Winner of the 2017 Asian And Transnational Studies Book Award, sponsored by the American Sociological Association - Asia/Asian American Section.
Winner of the 2017 Allan Sharlin Memorial Award, sponsored by the Social Science History Association.
Winner of the 2017 Thomas and Znaniecki Best Book Award, sponsored by the American Sociological Association (ASA) - International Migration Section.
Honorable Mention in the 2017 James B. Palais Prize, sponsored by the Association for Asian Studies (AAS) - Northeast Asia Council.
Scholars have long examined the relationship between nation-states and their "internal others," such as immigrants and ethnoracial minorities. Contested Embrace shifts the analytic focus to explore how a state relates to people it views as "external members" such as emigrants and diasporas. Specifically, Jaeeun Kim analyzes disputes over the belonging of Koreans in Japan and China, focusing on their contested relationship with the colonial and postcolonial states in the Korean peninsula.
Extending the constructivist approach to nationalisms and the culturalist view of the modern state to a transnational context, Contested Embrace illuminates the political and bureaucratic construction of ethno-national populations beyond the territorial boundary of the state. Through a comparative analysis of transborder membership politics in the colonial, Cold War, and post-Cold War periods, the book shows how the configuration of geopolitics, bureaucratic techniques, and actors' agency shapes the making, unmaking, and remaking of transborder ties. Kim demonstrates that being a "homeland" state or a member of the "transborder nation" is a precarious, arduous, and revocable political achievement.
About the author
Jaeeun Kim is Assistant Professor of Sociology and the Korea Foundation Assistant Professor of Korean Studies at the University of Michigan. Kim was a Postdoctoral Fellow at the Walter H. Shorenstein Asia-Pacific Research Center at Stanford University from 2012 to 2013.

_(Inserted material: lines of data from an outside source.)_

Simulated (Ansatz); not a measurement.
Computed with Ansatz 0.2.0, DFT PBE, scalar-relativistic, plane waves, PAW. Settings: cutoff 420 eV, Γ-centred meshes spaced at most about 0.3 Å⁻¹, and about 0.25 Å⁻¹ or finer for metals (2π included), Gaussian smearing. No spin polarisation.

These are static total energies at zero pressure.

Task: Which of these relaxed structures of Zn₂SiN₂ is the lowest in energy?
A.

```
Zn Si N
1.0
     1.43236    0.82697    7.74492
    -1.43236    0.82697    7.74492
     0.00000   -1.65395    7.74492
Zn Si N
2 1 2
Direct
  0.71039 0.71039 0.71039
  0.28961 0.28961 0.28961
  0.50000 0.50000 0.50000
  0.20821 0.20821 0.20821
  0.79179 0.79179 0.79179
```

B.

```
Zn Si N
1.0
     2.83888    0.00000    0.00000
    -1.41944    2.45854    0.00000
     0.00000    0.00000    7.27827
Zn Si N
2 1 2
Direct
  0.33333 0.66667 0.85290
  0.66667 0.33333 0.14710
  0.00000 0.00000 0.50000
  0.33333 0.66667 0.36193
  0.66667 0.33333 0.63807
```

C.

"Contested Embrace sets a new standard in the study of migration and the state. Kim's theoretically agile and ethnographically vivid account shows how ordinary people and governments across Northeast Asia have wrestled over the question of who is Korean, and what that means in practice."
—David Scott Fitzgerald, University of California, San Diego
"Contested Embrace is a brilliant and bracing analysis of transborder membership politics. Exhaustively researched and meticulously argued, Jaeeun Kim's book is required reading for anyone interested in modern Northeast Asia, comparative ethnicity and nationalism, and transnational and global studies. It is a great book to think with."
—John Lie, University of California, Berkeley
"This impressive work shows that neither instrumentalist nor culturalist views do justice to how states deal with their diaspora communities abroad and brings rare nuance to the vexed "transnationalism" problematic. Allergic to false binaries of many sorts, not least the one of micro v. macro, Contested Embrace is simply good sociology."
—Christian Joppke, University of Bern
"Kim's Contested Embrace presents a commanding account the long-term macrohistorical and regional interstate dynamics of the Korean transborder membership, mapping the twentieth- and twenty-first-century Korean migration and repatriation across East Asia. Whereas other scholars take the stringent regulation of in-migration as evidence of the ongoing importance of the nation-state in an age of migration and globalization, Kim looks into the state's direct and long-distance management of the diasporic population. She weaves together discrete studies of the state-diaspora relationship across time and borders with her comparative and historical method."
—Hyun Ok Park, Journal of Asian Studies
It is an impressive study, with in-depth historical narratives, engaging theoretical discussions, rich archival and ethnographic data, and nuanced analysis....Contested Embrace is the first extensive study that examines all the Korean transborder populations in Northeast Asia, including both Zainichi Koreans (Korean residents in Japan) and Korean Chinese."